Kicking the hornets’ nest

Adrienne Rich’s ‘Compulsory Heterosexuality and Lesbian Existence’

Ani O’Brien
11 min readJun 3, 2019

I’m hesitant to plunge back into these tumultuous waters, but with all the confusion and high-emotions I wanted to plainly layout my thoughts on the matter. Let me be clear that these are simply my thoughts and I don’t make any claims of authority on the subject bar my own experience as a lesbian dealing with compulsory heterosexuality.

Adrienne Rich

Adrienne Rich’s groundbreaking article Compulsory Heterosexuality and Lesbian Existence, written in 1980, has been cited time and again in the debate about Political Lesbianism in the past few decades. A self-professed Political Lesbian having bloomed late in life after having children and becoming widowed, Rich’s radical perspective that ‘compulsory heterosexuality’ funnelled young women into matrimony and childbearing to the exclusion of all else, was an “aha!” moment for feminists trapped in heterosexual unhappiness.

“The assumption that “most women are innately heterosexual” stands as a theoretical and political stumbling block for feminism.”

A great deal of the article is an analysis of the conditions through which women are prepped for heterosexuality and to make good wives and mothers. Rich explores the naturalisation of women as “sexual prey to men” through pornography saying, “even so-called soft-core pornography and advertising depict women as objects of sexual appetite devoid of emotional context, without individual meaning or personality — essentially as a sexual commodity to be consumed by males”.

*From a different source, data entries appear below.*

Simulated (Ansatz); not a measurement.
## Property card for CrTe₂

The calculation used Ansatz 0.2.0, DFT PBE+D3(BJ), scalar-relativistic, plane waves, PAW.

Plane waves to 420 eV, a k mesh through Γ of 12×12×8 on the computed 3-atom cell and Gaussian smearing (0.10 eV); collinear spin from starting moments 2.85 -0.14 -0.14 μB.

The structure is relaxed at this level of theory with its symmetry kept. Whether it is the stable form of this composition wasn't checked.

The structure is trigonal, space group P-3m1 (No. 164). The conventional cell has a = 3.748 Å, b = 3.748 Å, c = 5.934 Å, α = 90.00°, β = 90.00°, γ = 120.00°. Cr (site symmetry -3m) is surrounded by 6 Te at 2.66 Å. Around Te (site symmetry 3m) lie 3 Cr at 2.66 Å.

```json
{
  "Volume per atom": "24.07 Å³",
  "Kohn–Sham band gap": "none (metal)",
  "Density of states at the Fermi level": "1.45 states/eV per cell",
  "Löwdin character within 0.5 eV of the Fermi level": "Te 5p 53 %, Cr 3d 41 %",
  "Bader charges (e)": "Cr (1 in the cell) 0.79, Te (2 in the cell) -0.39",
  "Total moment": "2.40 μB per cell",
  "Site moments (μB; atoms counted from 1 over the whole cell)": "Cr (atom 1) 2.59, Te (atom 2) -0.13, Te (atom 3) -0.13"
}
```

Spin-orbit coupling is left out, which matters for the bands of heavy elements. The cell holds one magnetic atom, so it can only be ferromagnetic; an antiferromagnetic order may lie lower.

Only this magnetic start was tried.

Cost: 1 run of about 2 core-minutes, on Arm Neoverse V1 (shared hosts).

For me, Adrienne Rich’s analysis of compulsory heterosexuality as a concept is sound and entirely relatable. As children even today in the ‘Global North’, we are groomed to take our place in the heterosexual circle of life. We are tidied into gendered categories and encouraged into life roles based on our sex. Princesses fall in love with Princes, families on TV have a mum and a dad, women are depicted as madonna or the whore, and men the larrikin or the provider. Both boys and girls absorb these messages preparing them for their roles of dominator and dominated, nurturer and provider, husband and wife, mother and father. The assumption is that we all will follow this path in the role specific to our sex.

Of course, socialisation cannot be held entirely responsible for this as there must be a degree of evolutionary compulsion that has humans organising predominantly in ways that ensure the continuance of our species.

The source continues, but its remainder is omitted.